- Intra-African Fair Trade Deals Hit Over $30b
Over $30 billion trade deals were wrapped up at the close of the first Intra-African Trade Fair (IATF), yesterday in Cairo, Egypt, African Export Import Bank (Afreximbank), has said.
Its President, Prof Benedict Oramah, who spoke at the closing session of the IATF, said the success recorded, has reinforced the bank’s projection that intra-African trade can be developed to attain about 52 per cent from its current level of 15 per cent. The projected trade value could also reach between $170 billion and $250billion by year 2021.
He said the fair, organised by Afreximbank, has served as a vehicle and an avenue for the bank to achieve its objective of driving intra-African business deals. According to him, it has given the bank the opportunity to recognise its capabilities, share experiences on trade and investment issues, as well as understand the peculiarities that exist in the African Union (AU), and work with other countries to actualise the African Continental Free Trade Area (AfCFTA) Agreement.
Oramah, whose closing remarks was witnessed by former President Olusegun Obasanjo, Chairman of the IATF Advisory Council, the Commissioner, Trade and Industry at the African Union Commission, Albert Muchanga, the Chief Executive Officer, Export Development Authority, Egypt, Mrs. Sherine El Shorbagi and Rwandan Ambassador to Egypt, Sherish Saleh Habinana, host country of the next IATF in Kigali, in 2020, said Afreximbank has opened a Virtual Trade Fair online for buyers and sellers, saying the “platform will continue beyond the fair to the next one in Kigali.”
In his opening remarks, Obasanjo urged Africans to put behind what he called the blame game and move forward.
He said: “We need a change of culture and belief, we must believe in Africa and what Africans can do. There will be challenges, but with this trade fair, we have identified them.

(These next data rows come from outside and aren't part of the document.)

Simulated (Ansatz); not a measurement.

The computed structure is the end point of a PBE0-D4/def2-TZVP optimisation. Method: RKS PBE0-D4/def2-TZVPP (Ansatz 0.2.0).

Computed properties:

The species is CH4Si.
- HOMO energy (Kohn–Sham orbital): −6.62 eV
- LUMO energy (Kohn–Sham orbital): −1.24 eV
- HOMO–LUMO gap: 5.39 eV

“Let us come to the end of the blame game, let us leave slave trade, neocolonialism, let us put them behind, let us wake up. I want Africa to play a full part in the regional trade value chain, to be respectable producers and enhance our dignity.
“Let us work together, so we can swim together. There is no pride in poverty, but there’s respect in prosperity and power.”
Obasanjo said the continental fair has “delivered what it was intended to do and has provided a stage for importers and exporters to meet; it has seen business deals discussed and signed, and has enhanced and driven inter-African trade,” saying that all those who have driven this enterprise should be commended.
Muchanga said the African Union Commission will ensure that before the next IATF in Kigali, trade barriers that attended the Egyptian fair, including difficulties experienced in clearing exhibitors’ goods and hurdles in obtaining entry visas, would have been addressed.